The Head of the European Union Mission in Serbia, Vincent Degert, said that the media has a special role to play in the fight against corruption and that regardless of the Government’s views, it is necessary to build a public view that no one is above the law. Degert said that Serbia had not made progress in the fight against corruption, and suggested that a new strategy be drafted, whose implementation would be constantly monitored. “Serbia’s position on the anti-corruption performance scale is low. We have to consider the fact that Serbia has stagnated in this regard and I would say that it has been in decline for the last year. That is an alarm bell,” Degert said, recalling that even EU member states were invited to step up their fight against corruption. He announced that as early as December 2012, prosecutors and judges in Serbia would attend a special training in the topics of fight against corruption.
Serbian Minister of Justice and State Administration Nikola Selaković said that awareness of the fight against corruption and the harmfulness of corrupt behaviour was needed. “The media ranked fourth in terms of corruption in European statistics. In the first place there are political parties, in the second the police, and in the third, the judiciary,” Selaković said, pointing out that main problem is that citizens perceive but do not report corruption because of fear or rather their indifference and disinterest since they perceive corruption as a common occurrence. “Corruption is reported only if you trust the state and the local community, if you stand up and point your finger,” Serbia’s justice minister said. He announced a whistle blower protection bill with an aim to protect any person reporting corruption in the community or in the workplace.
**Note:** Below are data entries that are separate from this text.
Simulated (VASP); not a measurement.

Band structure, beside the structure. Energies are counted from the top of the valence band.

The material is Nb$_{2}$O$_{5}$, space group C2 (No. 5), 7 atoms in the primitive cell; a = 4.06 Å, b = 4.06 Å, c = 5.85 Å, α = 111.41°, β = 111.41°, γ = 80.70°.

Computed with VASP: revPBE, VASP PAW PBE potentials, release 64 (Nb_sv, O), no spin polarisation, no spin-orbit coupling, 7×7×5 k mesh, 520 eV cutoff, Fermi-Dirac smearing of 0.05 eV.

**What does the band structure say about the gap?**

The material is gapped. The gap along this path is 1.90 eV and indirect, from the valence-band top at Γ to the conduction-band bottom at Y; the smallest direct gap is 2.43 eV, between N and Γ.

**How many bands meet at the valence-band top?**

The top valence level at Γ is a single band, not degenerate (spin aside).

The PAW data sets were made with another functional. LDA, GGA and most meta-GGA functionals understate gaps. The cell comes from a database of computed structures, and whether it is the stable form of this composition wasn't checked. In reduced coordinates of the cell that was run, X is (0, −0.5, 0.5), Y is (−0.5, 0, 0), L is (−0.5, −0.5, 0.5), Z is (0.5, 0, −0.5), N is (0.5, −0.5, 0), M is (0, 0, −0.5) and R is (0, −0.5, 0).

The Chairman of the Board of the Anti-Corruption Agency, prof. Zoran Stojiljković presented the results of the Agency’s research conducted in cooperation with CeSID in spring 2012, which shows that the citizens of Serbia have a good understanding of the problem and causes of corruption. Citizens believe that the work of the state administration is one of the causes of corruption and more than 70% of them do not believe that state institutions are capable of protecting the public interest. Almost 90% of citizens believe that every institution must be responsible for preventing corruption “in their own house.” Yet, no institution can overcome this problem alone, as it is supported by the fact that more than 70% of citizens believe that better inter-institutional cooperation and coordination would make results. More than 70% of citizens believe that the fight against corruption would produce better results if both repressive and preventive methods were used.
Also, more than 80% of citizens believe that corruption also consists of the use of public resources in the personal and political interests of the tycoon, just like donating of officials or doing favour for something that is considered to be a regular job of an official. Almost 80% of citizens recognize nepotism, and more than 70% of citizens believe that corruption is an influence of different interest groups on the work of institutions. As professor Stojiljković pointed out, complicated and non-transparent procedures in the work of institutions, lengthy procedures and large discretionary powers, insufficient control and accountability in the work of civil servants, especially executives are considered the cause of corruption by the most citizens.
Following the plenary session of Anti-Corruption Forum, three parallel panels dedicated to combating corruption in public administration, in public and private companies, and in the media and civil society organizations were held. Panel participants discussed the ways how different sectors can contribute to the successful fight against corruption as well as of the importance of a personal example to counteract corrupt behaviour. The objectives of the Anti-Corruption Forum were to share best anti-corruption experiences and to improve the cooperation and coordination of the Anti-Corruption Agency with representatives of the public administration, business sector, civil society organizations and the media in Serbia.
Anti-Corruption Awareness Raising Campaign
“Corruption Steals the Future”
As a part of the two-year EU funded project “Supporting the Work of the Anti-Corruption Agency” IPA 2008, an integrated Anti-Corruption Awareness Raising Campaign has been designed and implemented to raise public awareness on the importance of preventing and fighting corruption. The national Anti-Corruption Campaign “Corruption Steals the Future” was awarded with silver by the Association of Market Communications of Serbia (UEPS). The communication campaign was conducted by Ksenija Renko, a senior communications expert from Croatia and Jasmina Krstic, communications expert from Serbia. The creative concept was conceived by the drafting agencies of DraftFCB + Afirma, and the video was directed by Srđan Golubović, author of the films Absolute One hundred, Trap and Circles. Awareness Raising Campaign was launched on March 30, 2013 and included integrated communication through various channels: television, radio, internet, leaflets, posters, brochures, social media, special events and PR activities. The micro-site of the campaign has gone live and today the address www.prijavikorupciju.rs is very active – citizens use it to report corruption cases in their environment.